The FCA and CFTC set out clear expectations, including that firms demonstrate to supervisors that they have a good understanding of their financial exposures and risks and are making efforts to address them. Andrew Bailey detailed key obligations that firms owe their clients, including that they must disclose risks “in an understandable way” and consider whether certain investments remain suitable for particular clients.
The fact that these developments occurred on the same day – and almost one year exactly since Andrew Bailey’s 2017 speech – demonstrates that the authorities are broadly aligned in their thinking and share a desire to accelerate the pace of transition to RFRs. Below, we set out exactly what happened on 12 July as well as further analysis of the most significant messages that came out.
What happened on 12 July?
- Andrew Bailey gave a speech entitled “Interest rate benchmark reform: transition to a world without LIBOR”. He also announced that the sterling RFRs working group would launch a consultation in July on developing a term forward-looking benchmark.
- The CFTC hosted a Market Risk Advisory Committee Meeting at which J. Christopher Giancarlo provided opening remarks; Commissioner Brian Quintenz issued a statement and Commission Rostin Behnam also provided a statement.
- The FSB published a statement on interest rate benchmark reform.
- The International Swaps and Derivatives Association (ISDA) published a market consultation on fall back terms.
Why LIBOR needs to go
Both Andrew Bailey and Chairman Giancarlo make clear that market participants should not consider the discontinuation of LIBOR as a remote possibility but as “a certainty”. Commissioner Quintenz is slightly less definitive: he notes whilst “LIBOR may continue to exist in the future, if participation continues to decline, questions may arise as to whether the rate continues to accurately reflect market conditions”.
The FCA, CFTC and FSB explain that there is a scarcity of underlying transactions in the international interbank and wholesale unsecured funding markets. This raises the question of what LIBOR is actually representative of, which has implications for the requirements of the EU Benchmarks Regulation (for further detail, see below). Without sufficient transaction data, LIBOR submissions must rely on expert judgement, which can make the benchmark more susceptible to misconduct; ensuring that LIBOR and other benchmarks are not vulnerable to manipulation and that the rate is representative is central to the EU Benchmarks Regulation and is also a “key part of the statutory mission of the CFTC”. For these reasons, the authorities take the view that transition must happen.

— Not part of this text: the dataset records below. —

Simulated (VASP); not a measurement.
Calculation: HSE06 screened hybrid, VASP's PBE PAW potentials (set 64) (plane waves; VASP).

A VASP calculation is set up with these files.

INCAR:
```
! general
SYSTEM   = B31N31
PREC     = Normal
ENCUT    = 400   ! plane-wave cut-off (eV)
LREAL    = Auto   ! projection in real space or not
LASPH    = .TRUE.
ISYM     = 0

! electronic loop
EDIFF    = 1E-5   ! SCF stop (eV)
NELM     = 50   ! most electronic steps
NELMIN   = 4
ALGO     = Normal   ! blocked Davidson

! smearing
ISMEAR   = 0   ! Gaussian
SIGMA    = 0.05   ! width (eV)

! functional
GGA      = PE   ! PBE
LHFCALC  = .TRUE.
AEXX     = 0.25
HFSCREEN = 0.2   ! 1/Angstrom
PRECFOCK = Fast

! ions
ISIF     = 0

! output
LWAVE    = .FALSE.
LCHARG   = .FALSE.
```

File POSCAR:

Avoiding a LIBOR “car crash”
Despite this, progress is not happening fast enough. In particular, Andrew Bailey raises the concern that the amount of contracts referencing LIBOR continues to grow: approximately $170 trillion of the interest rate swap contracts cleared by LCH reference LIBOR, and a little under one-third of these, by notional, mature after end-2021.
Whilst fall back clauses are useful, Andrew Bailey likens them to a “seat belt” in case of a “crash when LIBOR reaches the end of the road”. However, the “smoothest and best means for this transition is to start moving away from LIBOR in new contracts”.
He notes that one way in which future LIBOR could unfold is that either the administrator of LIBOR or the FCA judges that the benchmark is no longer sufficiently representative and no longer satisfies the requirements of the EU Benchmarks Regulation. Whilst it is possible that LIBOR production would cease at this point, the provisions allow for continued publication to prevent frustration or breach of legacy contacts. That would mean that the market could rely on LIBOR for legacy contracts, but not for new business. Andrew Bailey states that this “restriction on new trades would have a major impact on the ability to manage and hedge legacy portfolios, with impacts on liquidity or even availability of pricing”. He notes that those writing fall back provisions should consider this scenario carefully.
On the treatment of legacy contracts, Commissioner Quintenz confirms that the CFTC can provide “regulatory certainty” regarding legacy contracts that are amended to refer to alternative RFRs – “including how margin, trading and clearing requirements would apply to such amended contracts”.
Andrew Bailey states that, at this stage, he would not advise firms to rely on the possibility of “synthetic LIBOR” to assist with the legacy issue. The FCA has not seen a “compelling answer to how one-month, three-month, six-month and twelve-month term bank credit spreads can be reliably measured on a dynamic and daily basis”. LIBOR users must therefore “not rest any hopes on this”. On the question of whether a synthetic LIBOR, assembled from a RFR and a reasonable credit spread would be better than nothing for “stranded legacy contracts”, he notes that this is a similar idea to the fall back ideas that ISDA set out in its consultation (referred to above) and that he does not rule this out in principle.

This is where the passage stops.